OOIDA members Dean Adams of Delphi, IA, and Kenneth Reinsch of Texas City, TX, were among those who testified against Ledar. They said if it had not been for the association, they probably would not have been able to fight the fight.
“I wouldn’t have been able to afford it,” Adams said last month. “I probably would have tried to get someone to represent me, but without OOIDA, I don’t think I could have gotten anywhere.”
Reinsch has since left the trucking industry, but he maintains his OOIDA membership. He and his wife, Margaret, both said their goal in helping OOIDA with the lawsuit was simple.
“We just didn’t want this to happen to anyone else,” Margaret Reinsch said. “There are so many people out there who work hard, and they think when a company tells them this is the way something is done – well, you just don’t question it.
“But with OOIDA, you get true insight into the industry, and you find out that just because a company tells you something, it may not be the truth. … Without the insight from OOIDA, we wouldn’t have known where to turn or what to do.”

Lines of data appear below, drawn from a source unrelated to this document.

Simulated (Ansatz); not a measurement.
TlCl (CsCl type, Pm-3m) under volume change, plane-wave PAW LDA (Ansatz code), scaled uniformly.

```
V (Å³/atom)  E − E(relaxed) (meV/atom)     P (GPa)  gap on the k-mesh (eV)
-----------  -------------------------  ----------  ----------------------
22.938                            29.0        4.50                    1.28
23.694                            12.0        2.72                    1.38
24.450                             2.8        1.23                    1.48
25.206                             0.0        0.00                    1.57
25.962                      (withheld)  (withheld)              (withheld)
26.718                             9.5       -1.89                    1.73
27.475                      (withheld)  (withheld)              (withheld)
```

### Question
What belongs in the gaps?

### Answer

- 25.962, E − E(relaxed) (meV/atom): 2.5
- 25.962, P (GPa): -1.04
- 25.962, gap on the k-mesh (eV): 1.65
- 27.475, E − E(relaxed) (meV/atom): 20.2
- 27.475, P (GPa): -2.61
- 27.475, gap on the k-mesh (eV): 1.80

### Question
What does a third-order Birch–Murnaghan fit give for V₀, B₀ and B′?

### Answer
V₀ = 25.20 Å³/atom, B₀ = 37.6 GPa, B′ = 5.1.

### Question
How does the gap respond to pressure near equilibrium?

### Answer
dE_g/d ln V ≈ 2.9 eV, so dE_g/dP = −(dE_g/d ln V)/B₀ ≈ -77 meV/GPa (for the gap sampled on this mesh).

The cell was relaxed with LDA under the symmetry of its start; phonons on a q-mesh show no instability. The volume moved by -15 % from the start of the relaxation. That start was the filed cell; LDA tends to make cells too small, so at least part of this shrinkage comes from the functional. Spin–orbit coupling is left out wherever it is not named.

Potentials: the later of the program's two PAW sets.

As of press time, the judge and attorneys for both sides were still negotiating about the schedule for the damages phase of the trial. Attorney Cohen said he was hopeful that the evidence and testimony regarding damages could be presented by late summer or early fall.
“The remaining part of the case could be wound up by the end of this year,” Cohen said.
However, the trucking company officials do have the option to appeal. Cohen said he was not too worried about that prospect because Judge Gaitan wrote such a clear and specific decision.
“I feel quite confident that the judge’s ruling will stand any appellate scrutiny.”